A/B Testing the Shift

Not often do we get the chance to witness live experiments mid-season on player performance, but that is pretty much what we have in the MLB sticky stuff crackdown. By intervening on one of the elements that we suspect contributes to pitching performance and keeping the rest constant, MLB has done some of the hard work for analysts. Though this isn’t quite an A/B test on sticky stuff, but it’s probably enough to come to some concrete league-wide conclusions.

When we analyze a treatment or a change we usually want to know the answer to a counterfactual question. For example, what would have happened to the strikeout rate for the rest of the season if there was no sticky stuff ban? Since we know what happens after the treatment is applied, this is basically another way of saying “what was the effect of applying a specific treatment or changing something?” Knowing the delta between the two scenarios is impossible, but techniques from causal analysis and experimentation are designed to help.

I’ll leave sticky stuff analysis to someone else and focus my efforts on a long forsaken¹ controversy: the shift. The shifting surge has finally plateaued, sitting at 32 percent of plate appearances (PA) this year compared to 34 percent in 2020. Though there are a decent number of significant adjustments in shifting strategy on a team level, it seems as though we are closer to an equilibrium, and now may be a good time to check-in on how effectively teams are applying the shift. The shift fits the mold of a classic causal problem: teams are applying a treatment to players and we want to figure out if that treatment is effective. We have no way to run a randomized controlled trial, so I tried using some causal techniques try to get around this obstacle. Before attempting these methods, I first looked into how the shift has been analyzed in the past.

Historical Shift Analysis

There has been plenty of great analysis that looks into interesting angles of the shift such as Justin Choi’s articles on the Padres and Dodgers. Sam Miller wrote a good summary of past work in his article at ESPN and more recently, so did Ben Lindbergh. Some of the past analysis of shifts ignores the confounding factors embedded in the selection of shifted players. For example, if we just compared wOBA during the shift vs normal alignment, this makes the assumption that we expect the two groups to have the same wOBA without the shift. As we can see in this graph below, there is a clear influence of skill or projected wOBA of batters on the decision by teams to shift or not.
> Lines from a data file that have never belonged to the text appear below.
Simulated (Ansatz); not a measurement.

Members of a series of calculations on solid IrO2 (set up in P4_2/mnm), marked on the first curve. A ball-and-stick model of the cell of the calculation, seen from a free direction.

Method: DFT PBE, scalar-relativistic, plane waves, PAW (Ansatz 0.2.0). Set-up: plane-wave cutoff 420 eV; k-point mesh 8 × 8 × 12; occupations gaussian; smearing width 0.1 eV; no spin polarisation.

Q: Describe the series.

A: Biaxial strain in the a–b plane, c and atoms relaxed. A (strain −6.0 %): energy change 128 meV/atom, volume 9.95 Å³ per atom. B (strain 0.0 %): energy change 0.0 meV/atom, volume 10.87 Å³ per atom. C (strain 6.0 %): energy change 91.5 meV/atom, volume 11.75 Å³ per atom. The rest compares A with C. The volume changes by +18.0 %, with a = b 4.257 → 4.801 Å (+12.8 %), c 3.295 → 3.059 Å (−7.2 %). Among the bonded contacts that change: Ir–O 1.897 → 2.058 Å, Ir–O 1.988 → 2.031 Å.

Russell Carleton adjusts for some of these effects by changing the baseline BABIP to which they are compared. This might take care of the major underlying biases, but other effects like the opposing pitcher or certain elements of the batter’s profile may introduce further hidden effects. Tom Tango addresses this problem by using a WOWY analysis which looks at batter, fielding team, pitcher matchups and comes to the common conclusion that shifting against RHH is pointless and even detrimental. I think this is currently the best way to approach this problem since it controls for major factors and includes more players by not needing any minimum PA requirements.

With or Without You (WOWY)

Let’s first just recreate the process of Tom’s WOWY analysis to get a sense of what is going on here. For any year or collection of years we can take all the batter, fielding team, pitcher matchups with bases empty that had at least 1 PA with the shift and 1 PA with a normal alignment. Using the 2021 season (up to June 25th) we end up with only about 9% of all bases empty PA in our sample. To calculate the effect of the shift, we weight each matchups’ ($m$) individual effect by the harmonic mean of their shift and non-shift PA.

\[w_m = \frac{2}{\frac{1}{PA_m^{shift}} + \frac{1}{PA_m^{non-shift}}}\] \[effect = \frac{\sum_m w_m(wOBA_m^{shift} -wOBA_m^{non-shift})}{\sum_m w_m}\]

Following this methodology we see a -56 point effect for LHH and +38 point effect for RHH which, based on the overall usage of the shift, results in just an 8 point advantage for fielding teams. As Tom points out, why are teams still shifting against RHH? Since our sample is such a small fraction of the PA in 2021 we probably have pretty big error bars on this estimate. I resampled the 2021 season 1000 times and re-ran the WOWY estimate to get a distributional estimate of these effects.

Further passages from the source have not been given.